A case for type intersection: duck typing file-like arguments with an ad-hoc set of small protocols

blhsing · March 8, 2024, 10:14am

Currently “file-like objects” in Python is perhaps the most extreme use case of a duck typing system. A function can take any object as a “file” or “stream” argument as long as the object happens to have the set of “file-like” methods required by the function.

While such a design is convenient and versatile to use in a small project, it makes it difficult to tell in a large project exactly which methods need to be implemented for a file-like object in order to satisfy a particular function.

@Jelle, the developer of the typing module, has addressed the issue in this discussion:

And indeed, a look at _typeshed/__init__.pyi does reveal a good variety of protocols covering most of the file-like methods:

github.com

python/typeshed/blob/52daae514ade4692756bc47d16d9579f70aea93f/stdlib/_typeshed/init.pyi#L244


      
          
          FileDescriptor: TypeAlias = int  # stable
          FileDescriptorLike: TypeAlias = int | HasFileno  # stable
          FileDescriptorOrPath: TypeAlias = int | StrOrBytesPath
          
          # stable
          class SupportsRead(Protocol[_T_co]):
              def read(self, __length: int = ...) -> _T_co: ...
          
          # stable
          class SupportsReadline(Protocol[_T_co]):
              def readline(self, __length: int = ...) -> _T_co: ...
          
          # stable
          class SupportsNoArgReadline(Protocol[_T_co]):
              def readline(self) -> _T_co: ...
          
          # stable
          class SupportsWrite(Protocol[_T_contra]):
              def write(self, __s: _T_contra) -> object: ...
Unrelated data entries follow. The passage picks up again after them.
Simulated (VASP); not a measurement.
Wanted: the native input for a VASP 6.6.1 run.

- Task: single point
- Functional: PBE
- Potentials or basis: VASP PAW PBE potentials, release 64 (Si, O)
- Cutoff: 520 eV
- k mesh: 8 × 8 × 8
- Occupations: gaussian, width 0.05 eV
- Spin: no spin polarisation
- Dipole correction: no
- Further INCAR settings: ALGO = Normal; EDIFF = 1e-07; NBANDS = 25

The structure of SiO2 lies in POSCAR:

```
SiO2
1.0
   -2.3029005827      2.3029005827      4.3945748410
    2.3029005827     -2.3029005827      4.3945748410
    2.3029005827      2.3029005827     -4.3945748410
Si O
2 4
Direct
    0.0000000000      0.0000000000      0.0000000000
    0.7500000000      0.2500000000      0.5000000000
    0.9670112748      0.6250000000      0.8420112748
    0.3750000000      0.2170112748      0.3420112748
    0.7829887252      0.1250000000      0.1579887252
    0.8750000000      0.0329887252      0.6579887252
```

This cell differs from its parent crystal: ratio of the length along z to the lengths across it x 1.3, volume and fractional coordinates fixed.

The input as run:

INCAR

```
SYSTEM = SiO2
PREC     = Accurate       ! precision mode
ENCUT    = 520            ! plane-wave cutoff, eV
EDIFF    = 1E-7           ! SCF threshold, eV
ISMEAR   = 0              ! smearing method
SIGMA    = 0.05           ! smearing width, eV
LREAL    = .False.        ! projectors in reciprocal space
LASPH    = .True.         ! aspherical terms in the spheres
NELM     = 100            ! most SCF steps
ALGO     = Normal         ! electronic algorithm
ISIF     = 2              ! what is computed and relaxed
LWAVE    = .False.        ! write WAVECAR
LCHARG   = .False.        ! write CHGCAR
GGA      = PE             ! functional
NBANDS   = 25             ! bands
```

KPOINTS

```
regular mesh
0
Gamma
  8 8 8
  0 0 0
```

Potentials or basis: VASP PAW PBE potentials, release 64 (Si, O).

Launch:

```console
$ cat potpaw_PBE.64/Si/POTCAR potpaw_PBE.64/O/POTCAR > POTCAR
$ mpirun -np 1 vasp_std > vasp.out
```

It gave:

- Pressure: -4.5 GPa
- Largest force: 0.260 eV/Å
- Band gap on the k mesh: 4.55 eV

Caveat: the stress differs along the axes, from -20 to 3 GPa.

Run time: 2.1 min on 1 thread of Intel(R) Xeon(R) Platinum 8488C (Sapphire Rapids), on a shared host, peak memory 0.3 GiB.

But the problem is that firstly, it’s a .pyi file meant for stubs for type checkers, and is therefore not directly importable.

And secondly, even if these small protocols are made available (by copying and pasting the code from the .pyi or by maintaining those small protocols ourselves), it would still be clumsy to use, having to define a dedicated Protocol just to type hint a file argument of a particular function:

class FooFile(SupportsRead, SupportsNoArgReadline):
    pass

def foo(file: FooFile):
    if (first_line := file.readline()).startswith('#!'):
        return first_line + file.read()

And then those who use a type checker then needs to find the definition of FooFile in order to understand that foo expects a file-like object that provides read and readline methods.

Wouldn’t it be more convenient and clearer to allow type hinting with an ad-hoc intersection of protocols in this case?

def foo(file: SupportsRead & SupportsNoArgReadline):
    if (first_line := file.readline()).startswith('#!'):
        return first_line + file.read()

hauntsaninja · March 8, 2024, 10:25am

You can directly import many of these protocols from GitHub - hauntsaninja/useful_types: Useful types for Python . There are folks working on a draft proposal to add intersections to the type system, I agree that easy intersection of protocols is a great use case.

Viicos · March 8, 2024, 1:12pm

I also encountered these protocols imported directly in library code:

from __future__ import annotations

if TYPE_CHECKING:
    from _typeshed import SupportsRead

I don’t know if this is a good practice? Seems to be fine as type checkers usually bundle a local version of typeshed

chepner · March 8, 2024, 4:11pm

This is documented at typeshed/stdlib/_typeshed at main · python/typeshed · GitHub.

My understanding is that _typeshed is “technically” an implementation detail for type checkers, but that code protected by if TYPE_CHECKING is similarly “lifted” into the type checker (since it’s there for use by the type checker, not your script at runtime).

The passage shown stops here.